That seems like a pretty spot on, organic way of figuring out how it works.

The issue I still have is the people who seemingly still only see white and gold or whatever. Is it trolling? Is it being pedantic? Can those people not read captchas? Do they just have trouble? Is it just to make a point? Mental inflexibility? It's a damn mystery.

[-] azertyfun@sh.itjust.works 7 points 3 days ago

In every configuration, every lighting condition, every monitor, every color manipulation, I see that picture as white and gold. Not once have I managed to see the blue dress, except in separate pictures of the same dress.

I understand the actual dress is blue and I understand the color theory, but even with the picture very heavily tinted blue my brain still interprets the dress to be in shadow and therefore white.

[-] Octagon9561@lemmy.ml 8 points 4 days ago

I've seen the original one back when it was first popular, still couldn't understand the white and gold people

[-] ptu@sopuli.xyz 3 points 3 days ago

That one is easy, on the left is black and blue and on the right white and gold

[-] tigeruppercut@lemmy.zip 2 points 3 days ago* (last edited 3 days ago)

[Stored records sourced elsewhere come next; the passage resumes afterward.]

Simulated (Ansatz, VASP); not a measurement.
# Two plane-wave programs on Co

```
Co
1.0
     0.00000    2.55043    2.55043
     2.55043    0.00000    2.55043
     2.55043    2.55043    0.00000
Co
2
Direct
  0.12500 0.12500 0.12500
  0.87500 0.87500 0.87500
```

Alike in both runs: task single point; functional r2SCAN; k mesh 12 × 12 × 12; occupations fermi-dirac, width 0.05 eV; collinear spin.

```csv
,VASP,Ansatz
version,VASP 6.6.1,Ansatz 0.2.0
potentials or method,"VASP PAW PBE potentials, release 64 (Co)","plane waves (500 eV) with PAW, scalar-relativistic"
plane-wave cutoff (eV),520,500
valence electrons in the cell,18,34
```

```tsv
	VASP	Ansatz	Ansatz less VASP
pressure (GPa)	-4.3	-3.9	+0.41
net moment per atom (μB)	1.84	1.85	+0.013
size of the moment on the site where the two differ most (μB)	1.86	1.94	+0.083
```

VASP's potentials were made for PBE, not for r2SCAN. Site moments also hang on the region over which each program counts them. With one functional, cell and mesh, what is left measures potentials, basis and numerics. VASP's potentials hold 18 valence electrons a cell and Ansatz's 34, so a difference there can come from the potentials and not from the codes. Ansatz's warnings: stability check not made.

That image shows how a white and gold dress could appear to be the same color as a black and blue one by putting a filter of blue over it, but the original has a shop window in the bg that looks yellow/white, so for me it's hard to see it as anything but blue and black (which is the actual dress color).

[-] angrystego@lemmy.world 2 points 3 days ago

The original can be interpreted in two ways either as the dress being in too much light, which was the actual case, or as the dress being in the shadow compared to the light background - which explains the blue tint as the effect of the shadow and leads to the gold and white perception.